The Smell of Molten Projects in the Morning

Ed Nisley's Blog: Shop notes, electronics, firmware, machinery, 3D printing, laser cuttery, and curiosities. Contents: 100% human thinking, 0% AI slop.

Category: PC Tweakage

Remembering which tweaks worked

  • Verifying a 32 GB USB Flash Memory Drive

    This resembles the 32 GB Micro SD card checkout, with the exception that, for some unknown reason, the available space doesn’t match up with the actual space occupied by the file. It also turns out that rsync deletes the incomplete file, rather than leaving a stub, which makes perfect sense, but was still a bit disappointing after two hours.

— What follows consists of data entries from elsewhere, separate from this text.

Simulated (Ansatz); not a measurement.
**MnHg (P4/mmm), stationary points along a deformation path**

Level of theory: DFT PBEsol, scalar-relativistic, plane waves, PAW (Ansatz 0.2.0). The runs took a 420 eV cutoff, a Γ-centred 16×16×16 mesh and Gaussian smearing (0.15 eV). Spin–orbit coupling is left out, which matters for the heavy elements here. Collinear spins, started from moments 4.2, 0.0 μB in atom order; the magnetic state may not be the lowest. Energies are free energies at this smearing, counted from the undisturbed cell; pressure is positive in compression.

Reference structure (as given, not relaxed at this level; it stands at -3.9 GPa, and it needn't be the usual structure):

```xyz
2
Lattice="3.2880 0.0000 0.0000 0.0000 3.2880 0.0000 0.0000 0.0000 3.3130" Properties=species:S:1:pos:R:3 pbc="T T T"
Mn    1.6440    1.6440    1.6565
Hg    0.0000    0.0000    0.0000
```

    I had two identical Sandisk Cruzer Fit Flash Drives, one of which appears here:

    32 GB Sandisk USB Flash Drive
    32 GB Sandisk USB Flash Drive

    Those squares are an inch on a side, so it’s a bit larger than the Micro SD card. Adding a lanyard loop on the plastic cap or a string between cap and drive seems like a great idea, because that little thing is certain to get lost.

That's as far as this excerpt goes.